The One Mistake We All Make When Disciplining Our Toddlers

The further I get on this parenthood journey, the more I embrace the maxim that less is more. I’m discovering as I go that kids need far fewer toys than we often stuff into their play spaces. They need less in terms of instruction (failing has its benefits) and less structured time planned down to the minute (boredom has its perks too). And when it comes to time for discipline, kids need way less of us than feels natural to us as parents. But the more we attempt to establish our authority, the more we seem to undermine it.

Simply put, the less we say in a tense moment, the better. For a real-life example, I am going to throw my husband under the bus for a moment. While he is a wonderful, loving, and tender-hearted dad, he has some growing to do in the disciplinarian department. As my mom once observed after witnessing him give our then 3-year-old a stern speech, “He talks too much.”

I understand his approach because I’ve been down that road too. As parents, we want to raise our kids with respect and empathy—and oftentimes that feels like explaining our decisions in the moment. If my daughter launched into a game of tug-of-war over a toy with her cousin, my husband might intervene and attempt to reason with her, even when her emotions were flying high.

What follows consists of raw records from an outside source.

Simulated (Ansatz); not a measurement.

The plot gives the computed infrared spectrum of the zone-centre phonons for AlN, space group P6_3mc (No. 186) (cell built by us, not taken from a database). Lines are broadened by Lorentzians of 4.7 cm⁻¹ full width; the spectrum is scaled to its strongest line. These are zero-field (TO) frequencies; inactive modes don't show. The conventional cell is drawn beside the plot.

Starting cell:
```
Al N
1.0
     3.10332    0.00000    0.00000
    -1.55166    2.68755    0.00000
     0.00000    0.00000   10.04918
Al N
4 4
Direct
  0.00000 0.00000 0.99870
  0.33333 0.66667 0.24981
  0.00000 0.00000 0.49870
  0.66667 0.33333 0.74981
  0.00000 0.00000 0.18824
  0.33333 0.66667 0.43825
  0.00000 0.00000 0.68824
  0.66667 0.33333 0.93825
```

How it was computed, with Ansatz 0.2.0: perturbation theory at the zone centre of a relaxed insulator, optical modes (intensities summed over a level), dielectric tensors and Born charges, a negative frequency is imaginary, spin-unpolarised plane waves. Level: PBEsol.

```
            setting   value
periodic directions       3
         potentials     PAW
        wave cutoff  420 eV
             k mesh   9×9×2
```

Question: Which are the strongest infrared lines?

As emotions run high, it becomes more difficult for toddlers to access the higher-level language centers of their brain.


The trouble, of course, is that in these moments kids are no longer listening. “As emotions run high, it becomes more difficult for toddlers to access the higher-level language centers of their brain,” said Kate D., a speech and language pathologist. “This makes it challenging for children to process language provided to them and even more difficult for them to formulate a response back.”



So the answer? Talk less. Young children aren’t tuning into our lengthy speeches on why something is dangerous or how they should correct course. What a toddler will respond to is short, impactful phrases that get to the point. In the moment, this might look like saying to your child, “No. I will not allow you to hit your sister,” and then physically removing your little one from the situation.

But by all means, don’t be the parent who talks too much. It just might be that the only ears listening belong to your in-laws.